Since we are reviewing the refusal to grant a motion to dismiss the indictment, the allegations of the indictment and the unchallenged statement of proof of the prosecutor must be accepted as true. See United States v. Sampson, 371 U.S. 75, 78-79, 83 S. Ct. 173, 174-75, 9 L. Ed. 2d 136 (1962); Boyce Motor Lines v. United States, 342 U.S. 337, 343 n. 16, 72 S. Ct. 329, 332 n. 16, 96 L. Ed. 367 (1952).
It is important to emphasize that defendant was indicted for the felony offense of attempted tax evasion under 26 U.S.C. § 7201, not the misdemeanor offense of failing to file a tax return, 26 U.S.C. § 7203. In Spies v. United States, 317 U.S. 492, 63 S. Ct. 364, 87 L. Ed. 418 (1943), the Court discussed the difference between the misdemeanor of a willful failure to pay a tax when due and the felony of willful attempt to defeat and evade a tax. It held: "If the tax-evasion motive plays any part in such conduct [concealment of assets or covering up sources of income] the offense may be made out even though the conduct may also serve other purposes such as concealment of other crime." Id. at 499, 63 S. Ct. at 368. So also in United States v. Beacon Brass Co., Inc., 344 U.S. 43, 45-46, 73 S. Ct. 77, 78-79, 97 L. Ed. 61 (1952), the Court said: "The language of Sec. 145(b) [the predecessor to 26 U.S.C. § 7201] which outlaws willful attempts to evade taxes 'in any manner' is clearly broad enough to include false statements made to Treasury representatives for the purpose of concealing unreported income."
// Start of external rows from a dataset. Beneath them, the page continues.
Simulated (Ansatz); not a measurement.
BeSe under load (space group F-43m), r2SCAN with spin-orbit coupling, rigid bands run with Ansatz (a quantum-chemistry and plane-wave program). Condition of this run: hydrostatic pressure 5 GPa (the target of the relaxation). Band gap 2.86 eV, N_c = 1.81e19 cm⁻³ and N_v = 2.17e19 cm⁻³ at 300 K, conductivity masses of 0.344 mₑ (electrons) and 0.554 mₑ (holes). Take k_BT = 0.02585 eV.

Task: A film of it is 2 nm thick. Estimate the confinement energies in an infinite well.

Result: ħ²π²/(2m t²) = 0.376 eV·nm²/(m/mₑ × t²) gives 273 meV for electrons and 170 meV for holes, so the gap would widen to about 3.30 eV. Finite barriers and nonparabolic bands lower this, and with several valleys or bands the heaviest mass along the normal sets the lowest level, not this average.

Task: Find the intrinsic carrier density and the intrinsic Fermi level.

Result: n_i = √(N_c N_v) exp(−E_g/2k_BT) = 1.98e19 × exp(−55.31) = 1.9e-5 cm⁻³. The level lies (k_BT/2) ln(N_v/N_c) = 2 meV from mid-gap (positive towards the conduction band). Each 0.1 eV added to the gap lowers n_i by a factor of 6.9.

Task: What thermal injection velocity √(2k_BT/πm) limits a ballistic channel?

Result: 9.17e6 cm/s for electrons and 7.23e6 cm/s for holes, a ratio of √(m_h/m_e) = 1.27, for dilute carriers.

The case law substantiates the government's position that it is the date of the latest act of evasion, not the due date of the taxes, that triggers the statute of limitations. In United States v. Trownsell, 367 F.2d 815 (7th Cir. 1966), the court held that the statute of limitations started running in February of 1961 when defendant transferred a sum of money to a Swiss bank account notwithstanding that the taxes were due between 1946 and 1953. In United States v. Shorter, 608 F. Supp. 871 (D.D.C. 1985), the court stated the prevailing rule: "An act constituting evasion which occurs during the limitations period brings the prosecution within the statute of limitations even if the taxes being evaded were due and payable prior thereto." Id. at 874. See also United States v. Mousley, 194 F. Supp. 119 (E.D. Pa. 1961), aff'd without opinion, 311 F.2d 795 (3d Cir.), cert. denied, 372 U.S. 966, 83 S. Ct. 1091, 10 L. Ed. 2d 129 (1963).
We do not find the cases relied on by defendant controlling. In United States v. Habig, 390 U.S. 222, 88 S. Ct. 926, 19 L. Ed. 2d 1055 (1968), the Court considered the application of the statute of limitations to an indictment charging an attempt to evade taxes by filing a false return and aiding in the preparation and presentation of a false return. The Court held that the offenses were committed when the returns were actually filed. It rejected defendant's contention that the critical date was not when the returns were actually filed, but the earlier date when they were due to be filed. The Court held that it made no sense to assert that "Congress intended the limitations period to begin to run before appellees committed the acts upon which the crimes were based." Id. at 224-25, 88 S. Ct. at 927-28. The rationale of Habig supports the government's position here. The acts upon which the crime was based here are the false statements made in 1979 and 1983, continuing attempts to evade payment of the 1977 income tax. If all that defendant had done was to fail to file his 1977 income tax return, then the last act of evasion would have been April 15, 1978, the date the return and tax were due. The defendant, however, by deceitful statements continued his tax evasion through January of 1983.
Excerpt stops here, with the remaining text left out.